Livingston v. Wolf

Decision Date06 October 1890
Docket Number76
PartiesJACOB LIVINGSTON v. J. H. WOLF
CourtPennsylvania Supreme Court

Argued April 28, 1890

APPEAL BY PLAINTIFF FROM THE COURT OF COMMON PLEAS OF CUMBERLAND COUNTY.

No. 76 May Term 1889, Sup. Ct.; court below, No. 4 August Term 1884 C.P. in Equity.

On June 18, 1884, Jacob Livingston filed a bill in equity against John H. Wolf, and others, his contractor and their employees averring, in substance:

That plaintiff and defendant Wolf owned adjoining lots fronting on North Hanover street in the borough of Carlisle; that upon the plaintiff's lot was built a valuable residence, and a residence was building upon the lot of the defendant, the front walls of both dwellings being bounded at the level of the pavement by the eastern line of the street.

That the defendant Wolf had begun the construction of a balcony sixteen feet above the pavement and projecting three feet over the building line into the street, and intended to construct, also, second and third story bay-windows projecting in like manner three feet into the public highway, and that said structures, if completed, would be a nuisance and injury to the plaintiff.

The prayers of the bill were for an injunction restraining the construction of said balcony and bay-windows, and for general relief.

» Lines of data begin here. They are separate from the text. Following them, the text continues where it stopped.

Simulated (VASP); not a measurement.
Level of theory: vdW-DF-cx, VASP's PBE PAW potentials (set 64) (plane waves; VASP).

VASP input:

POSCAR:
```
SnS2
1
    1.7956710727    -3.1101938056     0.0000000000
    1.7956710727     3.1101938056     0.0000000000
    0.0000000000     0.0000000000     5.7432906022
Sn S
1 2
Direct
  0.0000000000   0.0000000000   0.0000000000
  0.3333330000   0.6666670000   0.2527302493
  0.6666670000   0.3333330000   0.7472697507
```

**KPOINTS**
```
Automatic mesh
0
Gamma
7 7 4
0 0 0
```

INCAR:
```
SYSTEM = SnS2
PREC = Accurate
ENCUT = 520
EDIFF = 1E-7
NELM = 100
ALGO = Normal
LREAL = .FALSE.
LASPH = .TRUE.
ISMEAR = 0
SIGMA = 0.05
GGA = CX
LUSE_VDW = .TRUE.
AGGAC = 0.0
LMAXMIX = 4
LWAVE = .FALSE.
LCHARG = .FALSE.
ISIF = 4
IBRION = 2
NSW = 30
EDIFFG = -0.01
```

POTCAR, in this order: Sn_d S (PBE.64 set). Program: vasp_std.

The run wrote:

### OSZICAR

The answer of the defendants admitted the material averments of the bill, except that it was averred that the bay-windows, extending from the floor of the balcony to within about four feet from the cornice of the house, would project but two feet four inches from the front of the building; that neither of the structures would project farther from the building line than was permitted by the borough ordinances; and it was denied that the structures would constitute a nuisance to the plaintiff.

Issue having been joined, the cause was referred to Mr. H. S. Stuart, as examiner and master, who subsequently reported as follows:

Hanover street is one of the principal thoroughfares in the borough of Carlisle. It is a public highway eighty feet wide, laid out by the Penns, the proprietaries of the province at the time the borough of Carlisle was originally laid out. The lots on either side of this street were numbered and sold, and were described in the conveyances as bounded on the east or west, as the case might be, by Hanover street. The lots were sixty feet wide and two hundred and forty feet in depth. The distance from the base of these lots to the building line of the street is two hundred and forty feet. Mr. Wolf's house is situated on a part of one of these lots, and immediately adjoining, on a part of another of these lots, is situated Mr. Livingston's house. Both houses are on the eastern side of said North Hanover street about midway between Louther street and Mulberry alley. The Livingston building is south of the Wolf building, and the base line of both buildings is on the building line of the street. . . .

From the pavement to the top of the Livingston building, the distance is thirty-five feet, nine inches, i.e., to level of cornice. To level of cornice on Wolf building, in same manner, is forty-three feet six inches; to top of highest point on Wolf building is forty-six feet nine inches. The width of the Wolf building is twenty-six feet. The distance from pavement to floor of Wolf's veranda is seventeen feet four inches. The length of the veranda corresponds with the width of the Wolf building. The veranda projects upon the street three feet three inches. The bay-windows are situated in the middle of the veranda. That in the second story projects two feet three and one half inches from the building line upon the street; the height of said bay-window is twelve feet four inches. The bay-window on third story projects, in like manner, one foot, eleven and one half inches. The height of this bay-window to top of roof on third story is eleven feet nine inches. The width of the bay-window on second story is seven feet five inches. The width of the third story bay-window is six feet nine inches. From no point within the Livingston building can the bay-window be seen, nor can the veranda be seen from within the Livingston building, on the second story, except that nearest the said veranda. . . .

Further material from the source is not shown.